Opinion
Case No. 12-00649-TLM Adv. No. 13-06034-TLM
08-01-2014
Chapter 7
MEMORANDUM OF DECISION
INTRODUCTION
On April 29, 2014, Tom DeVries and DeVries Family Farm, LLC ("Plaintiffs") filed a motion to amend their adversary complaint to include specific claims for attorneys' fees. See Doc. No. 57 ("Motion"); see also Doc. No. 58 ("Memorandum"). On June 9, Jay P. Clark ("Defendant") responded with an objection to the Motion. See Doc. No. 60 ("Response"). Plaintiffs filed a reply brief. See Doc. No. 61. The Court, having reviewed the parties' submissions, concludes oral argument would not aid the decisional process. This Memorandum of Decision disposes of the Motion.
Defendant's Response was timely by virtue of the Court's Order setting a June 9 deadline for any such response. See Doc. No. 59.
BACKGROUND AND FACTS
Plaintiffs filed this adversary proceeding on September 5, 2013. In their complaint, Plaintiffs pleaded a single cause of action under § 523(a)(2)(A), seeking a judgment holding nondischargeable an administrative claim that was awarded to them in Defendant's underlying bankruptcy case. While Plaintiffs did not plead a separate cause of action for attorneys' fees, they did request attorneys' fees and costs in their prayer for relief.

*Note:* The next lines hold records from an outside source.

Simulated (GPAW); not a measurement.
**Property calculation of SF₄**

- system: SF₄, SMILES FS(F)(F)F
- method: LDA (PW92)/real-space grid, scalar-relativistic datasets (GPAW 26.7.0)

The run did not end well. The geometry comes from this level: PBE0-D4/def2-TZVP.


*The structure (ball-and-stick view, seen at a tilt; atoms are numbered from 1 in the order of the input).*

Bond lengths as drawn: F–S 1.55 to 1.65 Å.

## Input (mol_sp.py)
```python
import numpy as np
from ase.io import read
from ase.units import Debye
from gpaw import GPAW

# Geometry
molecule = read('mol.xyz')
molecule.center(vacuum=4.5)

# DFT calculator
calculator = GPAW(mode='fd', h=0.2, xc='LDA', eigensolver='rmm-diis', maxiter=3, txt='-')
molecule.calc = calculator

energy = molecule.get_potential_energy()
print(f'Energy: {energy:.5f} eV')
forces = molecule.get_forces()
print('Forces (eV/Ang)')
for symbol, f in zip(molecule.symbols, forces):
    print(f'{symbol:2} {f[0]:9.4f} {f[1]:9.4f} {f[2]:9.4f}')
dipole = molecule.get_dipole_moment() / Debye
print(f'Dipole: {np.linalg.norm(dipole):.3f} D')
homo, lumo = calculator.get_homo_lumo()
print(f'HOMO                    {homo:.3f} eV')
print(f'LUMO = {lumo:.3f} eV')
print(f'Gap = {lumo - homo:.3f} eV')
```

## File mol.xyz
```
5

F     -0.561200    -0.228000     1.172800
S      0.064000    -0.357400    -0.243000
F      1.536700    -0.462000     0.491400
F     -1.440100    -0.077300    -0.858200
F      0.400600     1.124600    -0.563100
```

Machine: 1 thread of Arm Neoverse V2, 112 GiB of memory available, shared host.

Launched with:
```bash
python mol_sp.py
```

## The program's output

Unless otherwise indicated, all chapter, section and other statutory references are to the Bankruptcy Code, Title 11, U.S.C. §§ 101-1532, and all references to "Bankruptcy Rules" are to the Federal Rules of Bankruptcy Procedure, and all references to "Civil Rules" are to the Federal Rules of Civil Procedure.
Plaintiffs filed a summary judgment motion on November 13, 2013. The summary judgment motion presented only substantive arguments about the § 523(a)(2)(A) claim. Plaintiffs did not mention the attorneys' fees until summarily requesting them in their brief.
The Court granted summary judgment to Plaintiffs, see Doc. No. 32, and entered a judgment, Doc. No. 34 ("Judgment"), in their favor. The Judgment stated "DeVries is entitled to recover his costs and attorneys' fees. DeVries shall submit a memorandum of costs and attorneys' fees and supporting affidavit within the time allowed under the applicable rules."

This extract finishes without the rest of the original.